Monday, October 08, 2007

muddling through the art convention

Baked ziti with "beef", tomatoes, and capers; asparagus, fresh rolls & paprika butter, sour cream sugar cookies, water.

I'm at a convention. It's really not an art fair, it really is more of a convention, being held in a very corporate atmosphere, like a big, empty office floor with all of the cubicles removed. There are some booths, but mostly there are cheap convention chairs in groups, seemingly always a speaker, and there is stuff in alcoves along a wall that is like the cabinet wall in the Coke Gallery.

I'm there for two days, the first day I meet a woman running a booth, really just a couple of folding tables, really, with skirting attached around. She has some really interesting prints [which I can't quite remember at the moment], and I consider buying one. Maybe I don't have that kind of money, though.

The next day I'm back, and she has more prints, including some smaller ones that I'm really considering.

I decide to try my hand at making a drawing, myself. I get set up by someone atop a cabinet with some nice tracing vellum and a ruler. I start out with an oversized sheet of lined notebook paper under my vellum and after some consideration use the ruler to trace one of the double verticals along the left side, top tp bottom. Next I will make a boxy shape with a puckered side up in the top right. As I fiddle with how I'll execute this, I notice that my vellum is already covered in marks and lines, all very gesturally sketched, none drawn with a ruler and all accompanied with a large number of alpha-numeric notations. Where did all of this come from? I didn't make these marks. Ahh, I see, I had rotated my paper 90`, but I can turn it back straight and all of that disappears. Done.

I go back to talk to the woman about her prints she's brought today. But I get there and everything is different, she's excited as she tells me that she's quit her job (and I apparently inspired her?). She pulls away her tables and beneath is a big platform, the size of a queen bed. She starts rolling around on it, wants me to have a lay down, too. I really want to just talk about the prints, but that's going nowhere.

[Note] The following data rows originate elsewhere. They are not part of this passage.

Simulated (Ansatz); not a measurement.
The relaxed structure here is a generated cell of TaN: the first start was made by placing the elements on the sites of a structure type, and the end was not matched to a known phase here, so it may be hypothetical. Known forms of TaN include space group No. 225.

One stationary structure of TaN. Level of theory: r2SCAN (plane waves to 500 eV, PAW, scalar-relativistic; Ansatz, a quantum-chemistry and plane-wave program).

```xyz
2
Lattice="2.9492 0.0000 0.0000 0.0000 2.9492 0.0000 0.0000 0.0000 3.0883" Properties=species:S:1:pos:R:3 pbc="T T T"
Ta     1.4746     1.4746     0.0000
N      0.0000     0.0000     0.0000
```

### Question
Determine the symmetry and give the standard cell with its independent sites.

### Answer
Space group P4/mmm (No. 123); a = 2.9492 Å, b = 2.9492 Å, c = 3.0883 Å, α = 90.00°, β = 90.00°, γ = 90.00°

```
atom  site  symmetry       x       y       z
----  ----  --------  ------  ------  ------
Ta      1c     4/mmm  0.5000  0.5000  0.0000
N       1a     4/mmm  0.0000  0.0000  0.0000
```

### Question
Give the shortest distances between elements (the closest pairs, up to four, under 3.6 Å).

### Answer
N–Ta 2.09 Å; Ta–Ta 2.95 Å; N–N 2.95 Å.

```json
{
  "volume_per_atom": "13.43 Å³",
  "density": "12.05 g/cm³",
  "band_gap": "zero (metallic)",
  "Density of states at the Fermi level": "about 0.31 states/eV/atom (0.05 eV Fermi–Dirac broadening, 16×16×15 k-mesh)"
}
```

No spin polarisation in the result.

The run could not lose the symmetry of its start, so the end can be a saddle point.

Carol Walker is giving a talk, and I go to look at her prints, too, along the cabinet wall. I really like them, but then I realize that they are all done in deep sweet pea pinks and purples and I really can't commit to buying one. Leonora is in the audience and Carol is having a friendly banter with her. Something about a loan that Leonora took out way back in college that she never repaid. Leonora is going cross-stitch and laughs it off.